"The Autumn Budget created uncertainty, but it has not created the crisis some predicted"
- Allison Thompson - LRG
The UK lettings market has absorbed the pressures of the Autumn Budget with greater resilience than many predicted, according to new research from property services group LRG, which shows the majority of landlords choosing to hold or expand their portfolios rather than exit the private rented sector.
LRG's Winter 2025/26 Lettings Report, based on a survey of landlords and tenants across England and Wales, found that 51% of landlords plan to maintain their current portfolio or increase it following the Budget's tax measures. The findings point to a sector in strategic recalibration rather than freefall.
Tenant affordability drives rent-setting decisions
Despite cost pressures from taxation and regulation, landlord behaviour on rents has been notably restrained. Tenant affordability and the need to retain good tenants ranked as the single most important factor in rent-setting decisions, cited by 46% of landlords, placing it ahead of running costs, regulatory pressures, and tax obligations.

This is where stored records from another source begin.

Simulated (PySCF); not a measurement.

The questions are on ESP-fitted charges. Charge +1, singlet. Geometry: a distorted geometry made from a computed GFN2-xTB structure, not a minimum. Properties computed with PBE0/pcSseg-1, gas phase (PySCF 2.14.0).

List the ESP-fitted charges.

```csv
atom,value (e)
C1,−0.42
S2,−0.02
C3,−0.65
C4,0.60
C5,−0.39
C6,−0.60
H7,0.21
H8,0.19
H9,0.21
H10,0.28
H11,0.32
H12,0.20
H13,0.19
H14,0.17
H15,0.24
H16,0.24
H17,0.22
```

Nearly half of all landlords have not changed how they set asking rents over the past year, suggesting the sector is absorbing cost increases rather than passing them directly to tenants.
That restraint carries weight in a market where supply is under pressure. Nearly two-thirds of landlords expect supply to tighten further over the next 12 months, and half of tenants already report having less choice than a year ago. Against that backdrop, the decision by many landlords to hold rents steady is a meaningful indicator of how committed operators are prioritising long-term tenant relationships over short-term yield.
Clarity itself is driving confidence
When asked which Budget announcement had most influenced their outlook, the most common answer among both sales and lettings respondents was not a specific tax measure. Instead, 38% cited the absence of major disruption, specifically "no major changes, I can now move forward with my plans," as the factor that shaped their thinking most. In a period defined by prolonged uncertainty, predictability has become a confidence driver in its own right.
The contrast between the lettings and sales markets is instructive. While 39% of sales respondents described themselves as full steam ahead or more confident than before, lettings respondents showed far less volatility in either direction.
A third reported unchanged confidence levels, and fewer had completely changed course compared with their counterparts in sales. The lettings market, built on longer relationships and less transactional churn, tends to respond to structural shifts rather than short-term signals.
Buy-to-let incorporations hit record levels
Broader market data reinforces the picture of a sector in strategic rather than reactive mode. According to UK Finance, new buy-to-let lending rose 22.7% by volume in Q3 2025 compared with the same period a year earlier, with average gross rental yields reaching 7.15%.
LRG's own analysis of Companies House data tells a striking story. 67,114 new limited companies were incorporated under the buy-to-let SIC code in 2025, a 21% increase on 2024's figure of 55,603, with January 2026 already running 10% ahead of the same month last year. The upward trend stretches back to 2015 without interruption.
This is not the behaviour of a sector in panic. It is the behaviour of a sector professionalising, with landlords restructuring for the long term rather than heading for the exit.
The shift in who is letting reinforces that conclusion. According to the 2024 English Private Landlord Survey, commissioned by the Ministry of Housing, Communities and Local Government, landlords with five or more properties now account for 49% of all tenancies despite representing just 17% of all landlords.
The share of landlords operating through a limited company structure has nearly doubled since 2018. The private rented sector is not shrinking. It is consolidating around committed, professional operators.
What this means for landlords and tenants
For landlords considering their position, the data highlights several themes shaping the market:
- The majority of active landlords are staying in and planning for the long term
- Limited company structures are increasingly the vehicle of choice for portfolio growth
- Tenant affordability is the primary consideration in rent-setting, ahead of tax and regulation
- Supply is expected to tighten, but remaining landlords are not responding with aggressive rent increases
"The Autumn Budget created uncertainty, but it has not created the crisis some predicted," said Allison Thompson, national lettings managing director at LRG.
"What we're seeing is a market finding its level. Landlords who have decided to stay are doing so strategically, with affordability and tenant retention at the centre of their thinking rather than short-term yield."
"That's a meaningful shift, and one that's good for the long-term health of the private rented sector. The lettings market has always been more resilient than the headlines suggest, and this data shows that resilience in action."
With buy-to-let incorporations rising, lending volumes recovering, and the committed core of the landlord market actively investing, the trajectory for the UK lettings market points toward further consolidation rather than contraction. Whether supply can keep pace with demand from tenants remains the central question for the year ahead.